Retry Queues Integration

The Retry Queues integration lets you configure Retry Queues used by specific workflow engine functions, notably exportViaRestWithRetry. The standard exportViaRest and sendViaRest functions do not attempt to retry a failed REST request. These actions log the failure, but take no further action. Where an outbound request needs to be retried on failure, then a you should use a retry queue and a retrying function.

A retry queue defines the characteristics of the queue (the max retry count, the retry interval and the workflow) that should be retried.

Constraints

  • The retry queue is held in memory. This queue is shared between moog_farmd instances. If both primary and secondary moog_farmd instances are shut down, then the retry queue is lost and is not recreated on startup.

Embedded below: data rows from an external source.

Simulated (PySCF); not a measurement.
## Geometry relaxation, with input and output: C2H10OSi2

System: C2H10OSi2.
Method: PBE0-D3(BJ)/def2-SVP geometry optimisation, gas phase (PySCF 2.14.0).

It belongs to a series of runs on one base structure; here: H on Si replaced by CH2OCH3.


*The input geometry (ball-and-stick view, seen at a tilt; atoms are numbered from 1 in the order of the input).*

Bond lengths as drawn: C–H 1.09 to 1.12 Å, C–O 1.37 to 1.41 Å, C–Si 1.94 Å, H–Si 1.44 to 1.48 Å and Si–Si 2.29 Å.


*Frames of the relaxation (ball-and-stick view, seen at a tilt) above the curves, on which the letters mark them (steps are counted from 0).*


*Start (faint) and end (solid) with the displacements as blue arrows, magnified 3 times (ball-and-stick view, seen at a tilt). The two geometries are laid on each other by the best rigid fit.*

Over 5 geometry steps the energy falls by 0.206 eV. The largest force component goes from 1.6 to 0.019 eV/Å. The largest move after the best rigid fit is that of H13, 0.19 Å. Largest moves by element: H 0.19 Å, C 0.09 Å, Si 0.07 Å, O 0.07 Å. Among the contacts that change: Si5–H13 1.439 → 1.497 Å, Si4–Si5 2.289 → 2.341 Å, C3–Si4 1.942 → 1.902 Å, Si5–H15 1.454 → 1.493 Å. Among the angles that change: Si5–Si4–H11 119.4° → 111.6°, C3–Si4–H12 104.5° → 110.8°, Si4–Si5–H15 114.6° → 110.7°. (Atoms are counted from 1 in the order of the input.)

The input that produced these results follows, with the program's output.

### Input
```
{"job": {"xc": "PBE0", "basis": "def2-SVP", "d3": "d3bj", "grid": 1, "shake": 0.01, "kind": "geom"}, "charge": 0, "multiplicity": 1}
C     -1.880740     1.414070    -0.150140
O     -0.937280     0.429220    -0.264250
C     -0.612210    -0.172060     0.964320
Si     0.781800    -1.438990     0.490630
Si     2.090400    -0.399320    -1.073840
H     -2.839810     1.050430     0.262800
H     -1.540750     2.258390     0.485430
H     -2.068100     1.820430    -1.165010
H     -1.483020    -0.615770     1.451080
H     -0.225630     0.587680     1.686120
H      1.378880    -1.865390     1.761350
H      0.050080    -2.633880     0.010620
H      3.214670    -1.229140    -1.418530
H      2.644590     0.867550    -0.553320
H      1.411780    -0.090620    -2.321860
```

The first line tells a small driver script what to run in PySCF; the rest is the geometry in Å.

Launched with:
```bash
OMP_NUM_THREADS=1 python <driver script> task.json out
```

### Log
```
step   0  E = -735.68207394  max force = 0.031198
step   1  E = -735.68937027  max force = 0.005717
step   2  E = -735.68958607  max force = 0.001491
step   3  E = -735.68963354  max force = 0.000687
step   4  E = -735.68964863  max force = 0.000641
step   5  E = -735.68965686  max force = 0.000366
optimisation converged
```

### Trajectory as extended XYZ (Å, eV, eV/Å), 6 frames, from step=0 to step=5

  • The retry queue is not aware of the error that caused a retry to be attempted. For example, if a request failed due to an authentication error, it would still be retried, even if it was liable to fail again without intervention.

  • The retry queue does not hold the failed payload itself, it holds the Alert or Situation Id. When the retry is attempted, the current Alert or Situation state or contents is sent to the configured workflow.

    For example, if an event was being exported and had a severity of 5, but between the export failure and retry attempt the alert had cleared, the current cleared alert would be the payload.

  • The user is not notified of retries that exceed the retry limit except via log entries.

Installation

The Retry Queue behavior relies on the Scheduler Moolet, and an associated Moobot JavaScript file (MOCScheduler.js) . A Moolet configuration file (scheduler-235.conf) and the base Moobot are distributed as part of the Add-ons.

Important

If the Scheduler Moolet is not currently in use, then these files can be used as-is (rename schedule-235.conf to scheduler.conf). If the Scheduler Moolet is already in use, then you need to merge the Retry Queues Moobot contents into the existing Scheduler Moobot file along with the job schedules itself.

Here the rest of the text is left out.